SWEDISH BARITONE : HAGEGARD IN RECITAL AT AMBASSADOR
Hakan Hagegard, once Ingmar Bergman’s unforgettable Papageno and now a luminary of sorts at the Met, returned to Pasadena Sunday night for his third Ambassador Auditorium recital in as many seasons. This occasion, however, wasn’t like the others.
The personable Swedish baritone had brought along Judith Blegen for pretty-soprano support in 1984, and Barbara Bonney filled a similar function last year. In both of the joint recitals, the musical menu had juxtaposed high art with low schmaltz and cabaret banter.
This time, a far more somber Hagegard carried the vocal honors alone--with a lot of help from his accompanying pianist, Warren Jones. The singer banished all traces of cutesy talk and, apart from a strange operatic detour in mid-program, concentrated on relatively lofty poetic challenges.

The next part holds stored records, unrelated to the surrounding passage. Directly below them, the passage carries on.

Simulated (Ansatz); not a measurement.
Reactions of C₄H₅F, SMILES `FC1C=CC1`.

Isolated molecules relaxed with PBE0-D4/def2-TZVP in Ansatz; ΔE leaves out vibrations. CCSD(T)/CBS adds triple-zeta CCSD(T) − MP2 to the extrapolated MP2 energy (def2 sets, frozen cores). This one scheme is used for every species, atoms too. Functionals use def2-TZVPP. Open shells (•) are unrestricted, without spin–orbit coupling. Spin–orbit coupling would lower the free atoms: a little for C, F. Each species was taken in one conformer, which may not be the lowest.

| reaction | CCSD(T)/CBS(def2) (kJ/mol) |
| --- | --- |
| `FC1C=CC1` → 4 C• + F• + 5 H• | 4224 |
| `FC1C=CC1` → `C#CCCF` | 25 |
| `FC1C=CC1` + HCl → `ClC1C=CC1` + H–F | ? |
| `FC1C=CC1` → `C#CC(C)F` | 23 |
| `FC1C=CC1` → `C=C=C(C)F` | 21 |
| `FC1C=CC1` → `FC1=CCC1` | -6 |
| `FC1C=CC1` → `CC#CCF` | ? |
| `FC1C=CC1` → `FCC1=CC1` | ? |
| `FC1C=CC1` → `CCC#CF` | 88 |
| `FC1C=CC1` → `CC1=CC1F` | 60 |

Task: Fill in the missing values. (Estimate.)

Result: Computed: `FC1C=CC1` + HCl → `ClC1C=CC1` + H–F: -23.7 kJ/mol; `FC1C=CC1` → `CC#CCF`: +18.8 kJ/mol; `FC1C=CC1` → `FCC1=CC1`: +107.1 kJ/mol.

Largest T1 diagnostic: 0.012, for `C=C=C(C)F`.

He devoted the first half of the evening to 10 of the 14 Lieder that comprise Schubert’s so-called “Schwanengesang.” Given the brevity of the program, one wondered why Hagegard didn’t attempt the entire set. Since the composer himself never envisioned these songs as a unified cycle, however, the selective survey inflicted no aesthetic harm.
Hagegard lacks the sheer vocal weight, the vocal profundity and the dark vocal colors required for maximum impact in such brooding, bitter, heroic challenges as “Der Atlas” and “Der Doppelgaenger.” When listening to his intelligent, essentially lyrical performances, it is best to put the sound of Hans Hotter or Alexander Kipnis out of memory’s ear.
At the other expressive extreme, Hagegard did little to convey the growing cynicism that lurks beneath the cheerful, nimble surface of “Abschied.” Dietrich Fischer-Dieskau proved decades ago that even a light voice can project the inherent drama of this little masterpiece if sufficient attention is paid to tension of line and nuance of articulation.
In the more straightforward, equally intimate songs, Hagegard impressed with pervasive sweetness of tone, with lightness of articulation and with simple, unabashed charm. Yet he relied too much, even here, on pretty sounds and casual parlando. One longed for a legato better sustained, for a pianissimo better focused.
After intermission, in a bizarre shift in stylistic gears, Hagegard turned to the pop extroversion of the “Pagliacci” prologue. He phrased elegantly if not idiomatically, rose to a ripsnorting high A-flat, but never could let one forget that this was a slender Silvio voice trying valiantly to impersonate a fat-toned Tonio.
Matters improved emphatically from this point on.
Hagegard luxuriated in the introspective nostalgia and muted Wagnerian nobility of Wolfram’s ode to the evening star.
He brought compelling rapture and, as needed, wit to three Richard Strauss songs. It will be difficult to forget the nostalgic, poised, ascending lines--exquisitely articulated, perfectly focused--that ended “Anbetung.” Wie schoen!
The final Hugo Wolf group, delivered with comparable point and sensitivity, culminated in the kick-the-critic-down-the-stairs whimsy of “Abschied.” It is always good for a laugh.
Only two encores followed, one arcane and one obvious. First Hagegard ventured a poignant Carissimi aria, then Brahms’ Lullaby.